Key takeaways on what the United States Central Command port blockade means for Iran, global energy markets, and the ceasefire

  • CENTCOM confirmed the naval blockade of all Iranian ports on the Arabian Gulf and Gulf of Oman would begin at 10 a.m. Eastern Time on April 13, 2026, applying impartially to vessels of all nations calling at Iranian ports while preserving freedom of navigation through the Strait of Hormuz for ships not bound for Iran.
  • The formal United States Central Command order is narrower in scope than Trump’s Truth Social language, which described a blockade of all ships entering or leaving the strait, a distinction with significant consequences for global shipping, allied governments, and the legal standing of the operation.
  • The United States Department of Justice announced it would criminally prosecute anyone buying or selling sanctioned Iranian oil, adding a legal enforcement layer to the naval blockade and extending pressure to third-party buyers in China, India, and other countries.

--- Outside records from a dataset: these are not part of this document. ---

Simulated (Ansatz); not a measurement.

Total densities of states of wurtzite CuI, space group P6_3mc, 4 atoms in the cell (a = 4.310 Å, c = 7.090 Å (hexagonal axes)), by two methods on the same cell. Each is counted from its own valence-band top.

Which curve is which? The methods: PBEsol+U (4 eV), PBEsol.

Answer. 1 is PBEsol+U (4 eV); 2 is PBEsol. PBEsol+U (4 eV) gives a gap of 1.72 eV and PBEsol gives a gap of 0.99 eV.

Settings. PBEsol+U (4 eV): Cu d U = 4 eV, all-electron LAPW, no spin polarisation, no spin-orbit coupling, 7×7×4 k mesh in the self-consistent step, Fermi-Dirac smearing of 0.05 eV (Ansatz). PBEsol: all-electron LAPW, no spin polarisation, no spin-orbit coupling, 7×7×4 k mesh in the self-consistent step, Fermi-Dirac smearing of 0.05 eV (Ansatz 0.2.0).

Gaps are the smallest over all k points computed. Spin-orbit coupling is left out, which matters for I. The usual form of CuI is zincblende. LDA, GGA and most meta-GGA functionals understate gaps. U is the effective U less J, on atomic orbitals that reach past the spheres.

  • The United Kingdom and Australia both declined to join the blockade, with the United Kingdom saying it was working with France and other partners on a separate coalition to protect freedom of navigation, reflecting a widening gap between Washington’s unilateral approach and allied multilateral preferences.
  • Global energy analysts warned that oil prices could remain elevated through the end of 2026 even after the Strait of Hormuz reopens, given a pre-existing supply deficit of approximately seven million barrels of crude per day and unresolved damage to regional oil infrastructure.